Bulletin NB Vol. 11 N. 6, April 2008

On April 2, 2008, the Quebec government introduced Bill 68 aimed at amending the Supplemental Pension Plans Act (SPPA). With this bill, the government hopes to offer defined benefit plan sponsors concrete measures for combating potential labour shortages.

This announcement confirms that Quebec is following suit with the federal government that introduced several amendments to the Income Tax Act (ITA) earlier this year. These amendments, which aim to promote phased retirement to encourage certain individuals nearing retirement to continue to work, took effect on January 1, 2008. The key measures announced in the Quebec bill are similar to those stipulated in the ITA and can be summarized as follows:

  • Going forward, a defined benefit plan could provide for the payment of a pension to members who continue to work and could allow these members to continue to accrue benefits in the plan.
  • To be eligible, members must have signed an agreement with their employer, be under 65 years of age and satisfy one of the criteria below:
    • be at least 55 years of age and entitled to an unreduced early retirement pension;
    • be at least 60 years of age.
  • Eligible participants could receive up to 60% of their accumulated benefits (life annuity and bridging benefit) while continuing to accumulate benefits in their pension plan based on time worked. Upon full retirement, the plan's pension will be determined without consideration of the amounts paid during the phased retirement period.
  • Members who receive phased retirement benefits will be considered active members and not retired members. As such, in the event of the member's death during the phased retirement period, the member will be considered to have retired on the day preceding his/her death.
  • Beginning January 1, 2009, the current provisions regarding phased retirement set out in the SPPA will no longer be in effect. However, members who made agreements with their employer before the bill's assent date will continue to avail themselves of these provisions.
  • As regards defined benefit plans with a defined contribution provision, the bill also provides for the possibility of paying a benefit other than a pension from the defined contribution provision. This benefit could not, however, exceed 60% of the pension the member would have been entitled to at the end of the previous fiscal year.

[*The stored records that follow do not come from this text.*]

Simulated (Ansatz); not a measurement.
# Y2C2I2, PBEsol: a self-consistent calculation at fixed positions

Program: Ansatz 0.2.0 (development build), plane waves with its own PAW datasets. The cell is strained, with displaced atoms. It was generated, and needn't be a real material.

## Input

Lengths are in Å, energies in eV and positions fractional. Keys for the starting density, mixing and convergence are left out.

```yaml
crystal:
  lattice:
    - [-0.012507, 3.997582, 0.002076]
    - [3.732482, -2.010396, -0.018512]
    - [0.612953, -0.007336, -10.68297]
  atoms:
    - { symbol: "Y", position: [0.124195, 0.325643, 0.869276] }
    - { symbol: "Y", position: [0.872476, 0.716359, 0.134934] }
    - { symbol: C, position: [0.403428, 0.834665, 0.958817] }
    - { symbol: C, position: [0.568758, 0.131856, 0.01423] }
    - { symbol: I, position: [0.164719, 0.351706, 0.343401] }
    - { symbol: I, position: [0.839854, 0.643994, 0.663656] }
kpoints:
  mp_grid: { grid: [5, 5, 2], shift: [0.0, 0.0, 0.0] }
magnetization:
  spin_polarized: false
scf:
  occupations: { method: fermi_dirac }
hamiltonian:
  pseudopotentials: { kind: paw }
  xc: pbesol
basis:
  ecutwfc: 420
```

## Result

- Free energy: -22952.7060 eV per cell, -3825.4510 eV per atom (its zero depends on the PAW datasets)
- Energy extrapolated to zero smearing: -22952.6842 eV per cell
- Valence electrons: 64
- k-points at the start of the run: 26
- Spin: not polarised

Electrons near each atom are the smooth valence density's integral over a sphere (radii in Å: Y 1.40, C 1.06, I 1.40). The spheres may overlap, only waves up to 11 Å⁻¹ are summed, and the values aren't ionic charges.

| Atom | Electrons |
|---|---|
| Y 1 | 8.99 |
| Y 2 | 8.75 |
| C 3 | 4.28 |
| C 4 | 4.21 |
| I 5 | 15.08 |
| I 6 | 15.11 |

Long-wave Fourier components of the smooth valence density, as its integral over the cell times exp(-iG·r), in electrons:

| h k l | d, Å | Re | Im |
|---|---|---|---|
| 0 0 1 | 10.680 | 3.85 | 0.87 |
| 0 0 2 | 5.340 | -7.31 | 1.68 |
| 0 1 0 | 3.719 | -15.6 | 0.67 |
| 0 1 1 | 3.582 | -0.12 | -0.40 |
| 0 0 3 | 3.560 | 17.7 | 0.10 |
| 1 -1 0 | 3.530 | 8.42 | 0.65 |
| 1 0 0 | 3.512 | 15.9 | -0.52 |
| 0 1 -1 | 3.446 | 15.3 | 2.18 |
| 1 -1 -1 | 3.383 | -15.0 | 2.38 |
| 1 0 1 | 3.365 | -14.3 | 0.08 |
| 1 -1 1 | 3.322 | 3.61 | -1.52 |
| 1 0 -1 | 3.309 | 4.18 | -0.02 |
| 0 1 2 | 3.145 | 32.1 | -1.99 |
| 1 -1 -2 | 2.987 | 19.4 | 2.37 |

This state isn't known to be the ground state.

Other highlights of the bill

To support the measures promoting continued employment proposed in the SPPA, the bill also provides for some amendments to the Act respecting the Quebec Pension Plan:

  • additional pension would be payable to individuals who receive employment income after they have begun drawing Quebec Pension Plan benefits.
  • The additional pension would be equal to 0.5% of annual employment income after 2007 in excess of the basic exemption ($3500).
  • The additional supplement would be determined annually and would become payable beginning January 1 of the following year. It would subsequently be indexed annually, as for the pension from the Quebec Pension Plan.

The bill also proposes some amendments to legislations applicable to pension plan funding to supplement or clarify certain measures set out in this legislation. It also repeals the act that has established temporary funding measures since 2005.

Tools for promoting continued employment

The decline in the Quebec workforce is an undeniable fact. The government's strategy for maintaining the Quebec workforce is promising for Quebec and the entire labour market. However, this strategy is not necessarily appropriate for all employers because they will experience the labour market transformation in very different ways over time. To support their workforce management efforts, employers will certainly want to persuade some of their employees to work longer than planned.

Before amending the official pension plan text to allow for the application of the measures proposed by the governments, it is important for all employers to assess their workforce requirements, identify all the tools they have at their disposal to help them achieve their workforce management objectives and understand the expectations of their employees whose careers are winding down.

Pension plans are certainly very valuable tools for supporting workforce management efforts, primarily when the employer's needs target its entire workforce. When, however, these needs target only certain employees or job categories, other tools that are not universally applied, as is typically the case with pension plans, may also be used effectively. Tools available to employers include salary adjustments, retention bonuses, group insurance plans and departure allowance programs. Other possible and very promising solutions worth considering to better meet the expectations of employees nearing the end of their career are flexible employment conditions, additional vacation and leave without pay.

Significant impacts

The proposed measures have made an agreement between the employer and employee an eligibility requirement. How effective will employers actually be in managing these types of agreements on an individual basis? This question is vital, given the costs associated with these measures arising from the new benefits payable. If an employer is unable to withstand the pressure from employees who will most certainly want these measures to be applied uniformly and universally, the impact on plan funding costs will be significant. For example, phased pension benefits paid to an eligible employee over two years represent an increase of approximately 10% in the value of plan commitments with respect to this employee.

What impact will these measures have on employers' workforces? Employees nearing the end of their career are generally seeking a better work/life balance and would like to have more time for themselves. The proposed measures could allow employees to realize their dreams more quickly than expected, while bringing them additional financial support. Therefore, employees who are eligible for these measures and planning to retire in a few years could cut back their work schedule now and use the additional financial support they would receive to offset the loss of income. For employers, this will inevitably mean a decrease in their workforce.

The proposed changes to the Quebec Pension Plan are very appealing because they would resolve an issue that could previously have been considered a source of contention for retirees. This issue stems from the fact that, in many cases, the retirees were required to contribute to this plan if they continued to work, without receiving any added benefits in return. It is also worth mentioning that individuals who work full-time after age 60 are required to make contributions to the Quebec Pension Plan and are not permitted to draw their pension. They are therefore not eligible for the additional pension. We can expect to see a certain number of workers request to cut back on their hours (by at least 20% to be eligible for a pension) at age 60 so that they can benefit from the additional pension.